Vacancy rates for urban apartments stand at or near record levels around the U.S., while millions of low-income earners have stopped paying rent but remain in their homes under state and federal eviction bans.
Those factors are jeopardizing the future of the $1.2-trillion market in mortgage-backed securities, which bundle individual mortgages into packages sold to investors.
Research firm Trepp has found at least 50 mortgages on multi-family properties that have balances totaling $1.5 trillion in which occupancy has shrunk 15 percentage points in 2020.
Occupancy of flats in San Francisco’s luxury NEMA apartments, across 10th Street from Twitter’s corporate headquarters, fell to 70 percent last year; New York’s Chelsea29 building, with a fitness center and roof terrace, is 25 percent empty.
Dwindling occupancy has affected only 4 percent of loans that reported occupancy rates by late 2020.
“The number of loans struggling with low occupancy rates has to go up,” Manus Clancy, Trepp’s research director, commented to the Financial Times.
“In big cities, we’re seeing occupancy sinking,” he said. “It’s expensive to live in these places…You can’t do anything with the amenities and you’re not going to the office. Those were often the reasons people stayed in their apartments. It’s not surprising” that people are absconding to cheaper, more spacious homes farther away from city centers.

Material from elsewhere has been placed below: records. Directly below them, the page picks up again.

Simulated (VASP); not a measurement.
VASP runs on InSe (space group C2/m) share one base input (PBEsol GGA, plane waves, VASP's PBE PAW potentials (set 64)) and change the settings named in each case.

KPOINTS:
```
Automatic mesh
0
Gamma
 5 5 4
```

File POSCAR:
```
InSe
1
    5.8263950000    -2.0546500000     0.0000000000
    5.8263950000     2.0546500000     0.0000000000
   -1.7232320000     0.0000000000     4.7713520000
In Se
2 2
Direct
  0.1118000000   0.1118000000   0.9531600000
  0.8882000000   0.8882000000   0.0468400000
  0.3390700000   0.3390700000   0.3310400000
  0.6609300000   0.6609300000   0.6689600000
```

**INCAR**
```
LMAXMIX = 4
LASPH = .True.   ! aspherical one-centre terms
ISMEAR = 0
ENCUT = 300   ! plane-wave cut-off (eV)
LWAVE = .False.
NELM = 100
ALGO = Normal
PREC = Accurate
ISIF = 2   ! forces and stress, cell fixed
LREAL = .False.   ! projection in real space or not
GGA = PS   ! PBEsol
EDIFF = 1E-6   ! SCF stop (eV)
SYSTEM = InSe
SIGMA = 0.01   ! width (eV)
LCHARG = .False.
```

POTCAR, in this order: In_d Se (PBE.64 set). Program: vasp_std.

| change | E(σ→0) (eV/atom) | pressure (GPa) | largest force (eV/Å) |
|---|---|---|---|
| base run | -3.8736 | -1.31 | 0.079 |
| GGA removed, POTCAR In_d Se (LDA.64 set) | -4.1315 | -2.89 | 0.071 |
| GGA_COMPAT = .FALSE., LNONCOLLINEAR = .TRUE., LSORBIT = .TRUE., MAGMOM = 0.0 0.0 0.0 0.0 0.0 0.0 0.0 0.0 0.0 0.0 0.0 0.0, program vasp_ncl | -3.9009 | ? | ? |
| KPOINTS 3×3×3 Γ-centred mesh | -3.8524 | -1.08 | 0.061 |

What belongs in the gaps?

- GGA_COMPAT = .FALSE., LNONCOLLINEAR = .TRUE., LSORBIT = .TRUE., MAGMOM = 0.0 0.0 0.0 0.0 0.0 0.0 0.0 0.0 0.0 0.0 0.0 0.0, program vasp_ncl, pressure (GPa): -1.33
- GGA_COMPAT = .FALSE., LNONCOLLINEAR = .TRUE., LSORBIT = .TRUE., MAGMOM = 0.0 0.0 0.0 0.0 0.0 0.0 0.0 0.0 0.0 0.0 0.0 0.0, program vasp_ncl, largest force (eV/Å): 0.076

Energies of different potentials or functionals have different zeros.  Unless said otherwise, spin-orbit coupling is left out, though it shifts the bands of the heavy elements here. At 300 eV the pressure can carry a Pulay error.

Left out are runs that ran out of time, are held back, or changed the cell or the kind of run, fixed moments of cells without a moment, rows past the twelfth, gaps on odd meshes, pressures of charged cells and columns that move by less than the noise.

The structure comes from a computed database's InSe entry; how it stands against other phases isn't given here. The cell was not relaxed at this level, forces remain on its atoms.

TREND FORECAST: As we have noted, with remaining low-income tenants continuing to be jobless and not being evicted, landlords are increasingly unable to pay their mortgages and taxes. Thus, bankruptcies will escalate during the coming winter months as the economy falls into the “Greatest Depression.”
And, considering the flight from urban areas, even if tenants could be evicted, it would be difficult to find renters.